When Lauren Collins talks about her seven years at the University of Denver’s Morgridge College of Education, she speaks in questions.

“How can we create really transformational, impactful [study abroad] experiences?” she asks. “What would be the best way to carbon offset study abroad programs? … [And] how do we have more equal community partnerships?”

These are just a sample of the many questions she has posed during her time at the University. In June, she’ll collect her PhD in higher education before going on to post-doctoral position teaching at the University of Montana Honors College.

While at DU, Collins has been much more than a student. She has been a staff member in the Daniels College of Business, managing outdoor education and international student acculturation. She has been an instructor, preparing students for study abroad. She has been a graduate assistant in the Center for Sustainability, operationalizing the DU food pantry and exploring carbon offsets. And, she has served as a community engaged fellow with DU’s Center for Community Engagement to advance Scholarship and Learning (CCESL), where she developed a photo voice project for the city and county of Denver.

Collins has carved out areas of inquiry across campus, but that’s just in her nature. “I’m interested in problematizing things,” she explains.

Her inquisitive path began in an undergraduate oceanography course at the University of Hawaii. (Eventually she would transfer to the University of Colorado Boulder, where she pursued bachelor’s degrees in international affairs and Chinese.) As her professor lectured on how China and India contribute to carbon emissions, questions stirred. “How do we solve both challenges of economic development and sustainability at the same time?” she mused. “I was like, ‘Oh my gosh. I have to learn Chinese and go to China,’ like a very ignorant 18-year-old. Slowly I learned it’s not a simple solution.”

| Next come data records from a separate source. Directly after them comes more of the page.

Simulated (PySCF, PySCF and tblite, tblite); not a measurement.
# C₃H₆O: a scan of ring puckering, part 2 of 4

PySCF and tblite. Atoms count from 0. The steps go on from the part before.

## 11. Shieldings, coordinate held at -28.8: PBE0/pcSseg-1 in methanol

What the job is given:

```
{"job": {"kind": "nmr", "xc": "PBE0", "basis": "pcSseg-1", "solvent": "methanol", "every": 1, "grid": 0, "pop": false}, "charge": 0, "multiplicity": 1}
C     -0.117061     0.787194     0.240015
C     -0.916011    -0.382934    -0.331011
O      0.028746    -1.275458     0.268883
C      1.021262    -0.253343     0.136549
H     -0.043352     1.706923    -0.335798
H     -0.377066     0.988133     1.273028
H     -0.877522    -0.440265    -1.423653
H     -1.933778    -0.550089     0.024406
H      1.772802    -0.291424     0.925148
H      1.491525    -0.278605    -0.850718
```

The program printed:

After studying abroad in Taiwan, Collins received a grant from the country’s Ministry of Education to return for a year after graduation, where she embedded herself in the community. After receiving her master’s degree in international studies at the University of Washington, she ventured to China (specifically Macau) on a Fulbright English Teaching Assistant Award.

“I went to Macau and worked in a university there for a year, which is when I realized I wanted to build a global career domestically in the U.S. rather than working abroad,” Collins says. “I was looking at different ways to pursue that and I realized that higher education was a field of study.”

That’s what brought her home to Colorado to study at DU. She began her tenure at the University as both a student and as a full-time employee at the Daniels College of Business. At Daniels, where Collins worked until turning toward sustainability projects in early 2017, her role focused on supporting international students and then on managing experiential learning programs locally and abroad. Questions began popping up again.

“How do we design learning experiences that are really profound and get into the heart space for students that can then change how they live later?” Collins asks. “How do we learn to listen rather than come and say, ‘We should change something?’ How do we show up in ways that benefit communities?”

These ideas form the basis of Collins’ research, conducted in partnership with the International Sustainable Development Studies Institute, which brings DU undergraduates to more than 20 different communities in Thailand that engage in sustainable practices. Focusing on three in particular, Collins conducted ethnographic case studies. She furthered her research by working with DU sustainability director Chad King and Cara DiEnno, associate director of CCESL.

For study abroad students, Collins identified great capacity for change at what she calls the “developmental edge.” There, she discovered, students found themselves stressed by an unfamiliar place, culture and language. The more willing students were to hop off that edge, the more they grew.

“In Thailand that could even be simple things like being willing to wear long sleeves and pants, which is hard when you come from a culture that is so much about freedom of expression through how you dress,” she explains.

Collins also looked at the impact of study abroad programs on host countries, noting that the third-party study abroad providers universities often employ to overcome such issues as risk management and capacity can be problematic. “There are a lot of amazing programs out there, but they end up bleeding some of the money out of communities and into other places. In tourism it’s called leakage,” Collins says. “Direct partnerships between educators and communities, if you take out the middle person, end up leaving more money in those places and having a higher impact.”

Collins hopes to share her interdisciplinary approach to research and education in her post-doctoral position. “I’ve been drawing on resources from sustainability, the Office of Internationalization, CCESL and other places to follow my path,” she says. “I think the honors college will be a cool space to continue doing that because I can teach in any department I want to.”

After her years at DU, moving on is both daunting and invigorating. “Change is always scary, but I’m just really excited to get to play in a different space,” Collins says. “I’ve really loved my experience, but it’s good to have closure and a next step, and I’m hoping to bring these different threads of interest to [my next] role.